I am a sentimental stuff holder-onto-er. I attach value to inanimate objects, much more value than I should. And it’s kind of embarrassing to admit the twinge of fear I have in this process of going through and letting go.
This summer while the kids were with my parents, I cleaned out the playroom and got rid of two van-loads of things. The women at the donation place asked me if my kids knew I was getting rid of their stuff. Heavens no. When they got home, they didn’t miss one single thing. In fact, they thanked me for cleaning. (!!!)
On October 2, my sister, my mom and I are having a yard sale. Kimba and my sister have both posted about their stuff recently. In fact, my sister had so much interest in some of the things she’s selling that she decided to put a few things on e-bay. They aren’t just any few things. They are Vintage Nesting Place things. But all of her other things will be at the sale. Several SUV loads of things.
We do yard sales almost every year, and when they’re over, I always swear and promise and vow I will never do one again. But there is just enough time in between them that I forget the pain and only remember the good parts. Kind of like having a kid.
This year, I’m not just selling the junk. I mean, I’m selling the junk, but I’m also selling more than just the junk. I’ve been thinking a lot about stuff, about the things I have and the things I love. I have a lot more things than I love, but I also love a lot of the things I have. So this year, I’m selling the things I don’t want, but I’m also selling some of the things I love-ish. It was painful at first, to go through some of the twins baby clothes, to pull out that cute skirt I bought in Spain (but haven’t worn in four years), to realize I have 4 too many apothecary jars, to let go of the clock that I love but have no place to put. So I took my sister’s advice: just price it and put in the yard sale pile. Then see how you feel.

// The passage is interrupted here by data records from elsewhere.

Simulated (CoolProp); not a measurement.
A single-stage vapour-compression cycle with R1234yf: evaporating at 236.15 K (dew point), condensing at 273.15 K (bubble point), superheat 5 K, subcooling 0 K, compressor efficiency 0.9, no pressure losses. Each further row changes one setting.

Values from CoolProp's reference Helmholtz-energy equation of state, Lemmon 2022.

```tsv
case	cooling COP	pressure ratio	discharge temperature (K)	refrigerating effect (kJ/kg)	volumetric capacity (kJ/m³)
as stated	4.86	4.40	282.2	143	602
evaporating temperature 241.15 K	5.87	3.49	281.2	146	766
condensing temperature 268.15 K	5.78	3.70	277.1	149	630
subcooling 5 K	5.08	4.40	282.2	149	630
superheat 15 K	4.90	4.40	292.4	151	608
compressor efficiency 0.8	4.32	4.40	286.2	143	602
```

And you know what? I feel good. I thought I would go back out to the garage and pull out things to bring back in the house. But I haven’t and I don’t think I will. This lightness breeds a longing for less. I think I could get used to it.
If you are local-ish, the bi-annual neighborhood yard sale will be at my parent’s house in Lake Park.
Not that you need more stuff, but you know what they say about one man’s trash.